The US Court of Appeals for the Federal Circuit found that 35 USC § 314(d) did not bar its review of a Patent Trial & Appeal Board determination that a petitioner was not estopped from maintaining inter partes review (IPR) proceedings since the alleged estoppel-triggering event occurred post-institution. Uniloc 2017 LLC v. Facebook Inc., Case Nos. 19-1688, -1689 (Fed. Cir. Mar. 9, 2021) (Chen, J.)
Facebook and WhatsApp (collectively, Facebook) filed two IPR proceedings challenging certain claims of Uniloc’s patents. Apple also filed a petition challenging a subset of claims of the patent. Facebook subsequently filed a third petition that was substantively identical to Apple’s petition and also filed a motion to join Apple’s IPR. LG Electronics filed petitions identical to Facebook’s three petitions and also filed motions to join Facebook’s IPRs. The Board instituted Facebook’s third petition and granted Facebook’s motion to join Apple’s IPR. The Board then instituted Facebook’s original IPRs and ordered the parties to “brief the applicability, if any, of 35 U.S.C. § 315(e)(1)” against Facebook, in light of the soon-to-be-issued final written decision for Apple’s IPR. At the time, LG’s petition and motion to join Facebook’s IPRs had not been decided.
In response to the Board’s order, Facebook argued that it should not be estopped under § 315 from challenging the patentability of any claim upon the issuance of a final written decision in Apple’s IPR. Facebook argued that if the Board did find it estopped, Facebook should be able to continue as a petitioner against one of the claims, which it never challenged, in Apple’s IPR. Facebook also argued that if LG’s IPR petition was granted and LG was joined as a party to its first IPR, the IPR should proceed as to all challenged claims (regardless of whether Facebook was found estopped) because LG was not a party in Apple’s IPR. Uniloc responded, arguing that once the Board issued a final written decision in Apple’s IPR, Facebook would be estopped as to all claims challenged in its first IPR and the Board must terminate that proceeding. Uniloc also argued that allowing LG to join the IPR would create inefficiency and confusion.
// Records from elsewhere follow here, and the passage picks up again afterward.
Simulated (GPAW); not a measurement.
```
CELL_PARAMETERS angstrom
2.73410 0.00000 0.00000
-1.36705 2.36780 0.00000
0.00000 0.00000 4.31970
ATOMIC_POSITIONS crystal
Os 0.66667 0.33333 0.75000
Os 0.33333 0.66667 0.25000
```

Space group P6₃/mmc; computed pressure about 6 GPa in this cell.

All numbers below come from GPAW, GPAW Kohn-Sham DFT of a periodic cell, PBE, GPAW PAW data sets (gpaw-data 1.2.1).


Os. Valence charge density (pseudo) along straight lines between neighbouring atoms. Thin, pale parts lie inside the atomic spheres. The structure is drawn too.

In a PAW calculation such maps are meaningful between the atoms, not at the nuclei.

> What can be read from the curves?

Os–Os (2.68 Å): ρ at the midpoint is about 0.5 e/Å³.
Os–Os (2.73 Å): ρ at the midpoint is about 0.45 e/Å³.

The Board ultimately instituted LG’s IPR petitions and granted LG’s motion to join Facebook’s IPRs. In its Patent Owner Responses to the original Facebook IPR petitions, Uniloc argued that LG should be barred from maintaining the first Facebook IPR once the Board issued a final written decision in the Apple IPR because LG was estopped as a real party in interest (RPI) or privy to Facebook. A few months later, the Board issued a final written decision in the Apple IPR upholding the patentability of all challenged claims. The Board’s decision in the first Facebook IPR found that Facebook was estopped under § 315(e)(1) as to claims also challenged in Apple’s IPR, but not other claims since § 315(e)(1)’s estoppel provisions apply only to grounds that the petitioner raised or reasonably could have raised “with respect to that claim.”